The crash of a military blimp in Pennsylvania after it broke free of its mooring on Wednesday has renewed scrutiny of the system’s effectiveness and its cost.
During Wednesday night’s Republican presidential debate, former Arkansas Gov. Mike Huckabee cited the program as an example of misplaced government spending.
“What we had was something the government made — basically a bag of gas — that cut loose, destroyed everything in its path, left thousands of people powerless,” he said. “But they couldn’t get rid of it because we had too much money invested in it, so we had to keep it.”
The goal of the system, named JLENS, is to detect and defend against low-flying threats like cruise missiles, battlefield ballistic missiles and aircraft or drones close to the ground.
A stationary blimp called an aerostat, almost the size of a football field, is floated up on a tether to a high altitude from which its radar can scan further over the horizon than ground-based radar in order to more quickly detect potential threats that can then be tracked by another blimp and shot down by defensive weapons like missiles or fighter jets.
But a 2012 report from the Pentagon’s Operational Test and Evaluation office faulted the program for what it called “low system reliability.”
“Testing identified problems with operator controls and displays, non-cooperative target recognition, friendly aircraft identification, and fire control radar software and track stability,” the report said. “These problems require future improvement.”
An L.A. Times investigation last month said the program was slow to roll out, inefficient and expensive, costing $2.7 billion.
“You have a bunch of problems implementing it: hardware problems, software problems and now a bad tether,” said CNN aviation analyst Miles O’Brien. “Makes you wonder if it’s not so much a white helium balloon as it is a great white elephant.”
Another problem for the program: On the day in April when a protester flew a small gyrocopter from Pennsylvania to the lawn of the Capitol without being intercepted, the blimps were not in the air.
Officials at NORAD, the North American Aerospace Defense Command which operates the blimps, said they were having their software upgraded.

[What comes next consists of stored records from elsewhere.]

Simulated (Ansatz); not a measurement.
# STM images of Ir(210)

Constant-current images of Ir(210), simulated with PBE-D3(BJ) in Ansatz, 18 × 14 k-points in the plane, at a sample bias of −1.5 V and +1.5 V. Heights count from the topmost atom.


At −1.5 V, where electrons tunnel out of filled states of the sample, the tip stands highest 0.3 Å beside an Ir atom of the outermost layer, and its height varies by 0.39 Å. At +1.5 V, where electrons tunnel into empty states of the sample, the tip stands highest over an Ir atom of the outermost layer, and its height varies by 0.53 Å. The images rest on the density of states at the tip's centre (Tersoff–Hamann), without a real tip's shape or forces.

Representatives at Raytheon, which makes the radar for the blimps, declined to comment on the program’s status, referring inquiries to NORAD.
Officials at NORAD stressed that the system is one year into a three-year test period, and the agency has not yet determined its effectiveness.
But supporters of the program say it has been steadily improved.
“That system has been excruciatingly tested, successfully, at White Sands, against simulated targets, real targets, and it does the job it was designed to do,” said Chet Nagle, a former pilot now with the Committee on the Present Danger.
“They’ll fix it whatever it is. And the fact that you have a test aircraft crash, or an aerostat break loose, doesn’t invalidate the system,” he said. “The fact of the matter remains, the threat that this system was designed to counter hasn’t gone away.”
The system is intended to address a danger that is difficult to defend against, said military aviation analyst Caitlin Lee: small, low-flying threats near Washington D.C., such as a cruise missile launched off the coast or a small unmanned aerial vehicle. Unlike an ICBM launched from Russia or China, she said, such low-flying objects have a small radar signature and a shorter interval until they arrive near the capital.
“I actually think it’s a pretty interesting system, because it gets at a really hard problem,” she said. “It’s kind of practical for that specific purpose.”
And compared to some of the alternatives, like fighter jets on alert around the clock to intercept incoming threats, a blimp on a tether could be considerably cheaper, she said.